Re: change proposal for issue-86, was: ISSUE-86 - atom-id-stability - Chairs Solicit Proposals from Tab Atkins Jr. on 2010-04-16 (public-html@w3.org from April 2010)

From: Tab Atkins Jr. <jackalmage@gmail.com>
Date: Thu, 15 Apr 2010 17:17:43 -0700
To: Ian Hickson <ian@hixie.ch>
Cc: "Edward O'Connor" <hober0@gmail.com>, Sam Ruby <rubys@intertwingly.net>, Julian Reschke <julian.reschke@gmx.de>, "public-html@w3.org WG" <public-html@w3.org>
Message-ID: <k2mdd0fbad1004151717z352f353aq46c9af16038fd361@mail.gmail.com>

On Thu, Apr 15, 2010 at 4:29 PM, Ian Hickson <ian@hixie.ch> wrote:
> I'm also not suggesting #1 above. It's quite possible to have multiple
> articles with the same content that aren't the same -- for example, if I
> just post "good night" each night to my blog, and my blog doesn't have
> permalinks or dates or whatnot, then there will be lots of "duplicate"
> articles.

I'm fine with those generating the same ID, and thus being treated as
duplicates.  That's such an edge-case that I can't care about it, and
the natural resolution seems sufficient.

> Similarly, a blog post with comments might have several "Get
> viagra" comments from "Anonymous Casino", yet they aren't the same.

A blog post's comments aren't serialized as entries by the Atom
conversion algorithm, as long as the page is formatted correctly (with
an <article> enclosing both the post and the comments).

Similarly, though, if your page happened to be formatted such that
comments were <article>s without ancestor <article>s, and you had a
number of precisely identical comments, I'm fine with those all being
treated as identical.  In fact, that is almost certainly the best
thing to do by default in terms of user experience.

> I'm suggesting that when it's impossible to come up with a good consistent
> ID, the UA should do its best. It might not be able to, in which case .

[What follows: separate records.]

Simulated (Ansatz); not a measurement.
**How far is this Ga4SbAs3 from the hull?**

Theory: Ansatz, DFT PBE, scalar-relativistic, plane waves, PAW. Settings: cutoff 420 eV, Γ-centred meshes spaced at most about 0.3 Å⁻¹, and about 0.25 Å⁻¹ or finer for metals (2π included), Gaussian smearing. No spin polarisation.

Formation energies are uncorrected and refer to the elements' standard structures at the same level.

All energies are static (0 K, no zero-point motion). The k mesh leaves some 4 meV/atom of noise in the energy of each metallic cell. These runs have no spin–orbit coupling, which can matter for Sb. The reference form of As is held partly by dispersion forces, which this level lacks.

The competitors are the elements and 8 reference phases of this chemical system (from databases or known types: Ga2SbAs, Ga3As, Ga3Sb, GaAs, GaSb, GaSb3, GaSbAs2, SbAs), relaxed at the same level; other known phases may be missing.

Yeah, sure.  Given a deterministic algorithm, though, a feed consumer
*will* be able to generate a consistent ID given the same content.
Thus making the requirement in the spec a MUST should be fine.  The
only thing that would prevent this is if it was somehow literally
impossible for the computer to run a deterministic hashing algorithm,
which falls under the "physical limitations" clause that allows UAs to
break any requirement they wish.

>> Either one means that, in some situations, readers will have a
>> suboptimal experience.
>
> Only if the HTML page is repeatedly converted, but yes, if that happens,
> e.g. if you subscribe to a dynamically updating conversion of an HTML page
> that for some reason (what reason?) can't keep track of previous IDs it
> has used, then you'll end up with a horrible experience.

If you "subscribe" to a blog's front page, it should be able to
generate an Atom feed that updates as you post new articles (which
appear on the front page and bump older articles off).  This requires
repeatedly converting the page.

However, as long as the content of each <article> hasn't changed, it's
still possible to generate a consistent ID between conversions using
the same tool.  That seems sufficient.

In the case that the article content changes regularly *and* there's
no canonical guid to extract, then it's a horrible user experience,
but that's precisely the case that we think is hopefully uncommon.

> Indeed. At least if we do a best-effort attempt at outputting content in
> this rare case, users will be able to fix up the feed before using it, if
> necessary. If the data is just dropped on the floor then they'll have far
> more work.

Agreed.

~TJ

Received on Friday, 16 April 2010 00:18:30 UTC